Or maybe I am off the mark, and just have not really seen it yet. Any opinions?  What will the next 10 years look like in the hot pepper world?
 
For myself I would love nothing more than operating a business of growing and selling peppers, spices, and sauces. The start up capital for the size is lacking. Would definitely work for an experienced person to learn from. 
 
I would imagine traveling salesman might be out there. Someone needs to go and hawk all the goods to restaurants and stores.
 
You are across the state line from me hot stuff. What part of Missouri are you in? I need to get down to southern MO for a float trip this year. Those spring fed rivers are amazing.
 
yeah biggest $ is with large volume repeat customers aka restaurants / markets.

if you can create something unique and have everything setup for a good PR blitz you could do it like puckerbutt. Otherwise yeah just small business. marketing / capital is the hard part.

Its less like weed. More like microbreweries.
There are the big established guys (tabasco, cholula, franks, Bonnie, Monsanto aka Budweiser,Coors,etc) then lots of small companies doing smaller runs / visiting local markets.
 
juanitos said:
Its less like weed. More like microbreweries.
There are the big established guys (tabasco, cholula, franks, Bonnie, Monsanto aka Budweiser,Coors,etc) then lots of small companies doing smaller runs / visiting local markets.
 
So true. The big guys dominate the industry, but there are plenty of small hot sauce/salsa companies that are just as good, if not better. It would be cool if there were more jobs in the pepper/hot sauce/salsa industry.
 
If money is important, unless you work for a big operation, growing peppers yourself, I think is the way to go. If you get the word out to enough people that you have peppers, you are only limited to how many plants you grow.
If you sell the peppers retail, and started in a small greenhouse, you can make $100 a plant in a full year. You want to make $20000, grow out 200 good producing plants. You want to make $40k, grow 400 plants, etc. Growing them outside with a short producing window and your numbers will be much lower.

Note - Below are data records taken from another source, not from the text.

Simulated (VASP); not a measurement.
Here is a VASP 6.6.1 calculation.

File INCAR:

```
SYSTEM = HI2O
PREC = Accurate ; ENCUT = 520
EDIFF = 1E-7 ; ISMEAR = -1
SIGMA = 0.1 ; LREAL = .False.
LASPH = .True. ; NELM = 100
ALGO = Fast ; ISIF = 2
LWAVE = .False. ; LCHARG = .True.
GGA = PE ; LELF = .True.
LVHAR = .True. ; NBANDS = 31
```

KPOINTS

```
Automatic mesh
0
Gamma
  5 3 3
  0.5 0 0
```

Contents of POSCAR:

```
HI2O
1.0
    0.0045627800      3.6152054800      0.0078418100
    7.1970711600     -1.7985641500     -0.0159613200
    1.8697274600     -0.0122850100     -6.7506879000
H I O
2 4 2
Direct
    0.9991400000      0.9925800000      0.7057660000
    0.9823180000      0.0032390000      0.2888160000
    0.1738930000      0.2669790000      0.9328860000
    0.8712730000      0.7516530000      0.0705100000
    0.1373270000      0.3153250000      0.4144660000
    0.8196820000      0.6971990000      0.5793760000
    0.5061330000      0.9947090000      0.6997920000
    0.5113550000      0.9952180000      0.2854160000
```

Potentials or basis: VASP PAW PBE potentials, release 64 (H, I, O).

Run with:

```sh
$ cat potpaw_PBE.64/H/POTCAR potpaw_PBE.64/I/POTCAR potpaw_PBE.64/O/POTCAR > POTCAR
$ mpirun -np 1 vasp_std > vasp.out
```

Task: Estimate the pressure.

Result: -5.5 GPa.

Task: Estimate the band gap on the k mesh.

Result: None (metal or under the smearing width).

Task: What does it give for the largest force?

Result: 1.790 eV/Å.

If you are an internet marketing genius, put together a seed business. If you could sell every seed you could produce, you could bring in 100k just growing a dozen good sized plants. I see the seed business is very lacking of quality people selling quality seeds, or for that matter, most places sell seeds that aren't even the right thing. Sure, we know people like Judy that has good stuff, but can we count more than the people you can count on one hand?
 
From what I can tell from my research, while you can make a living growing peppers, the real money is in pepper products.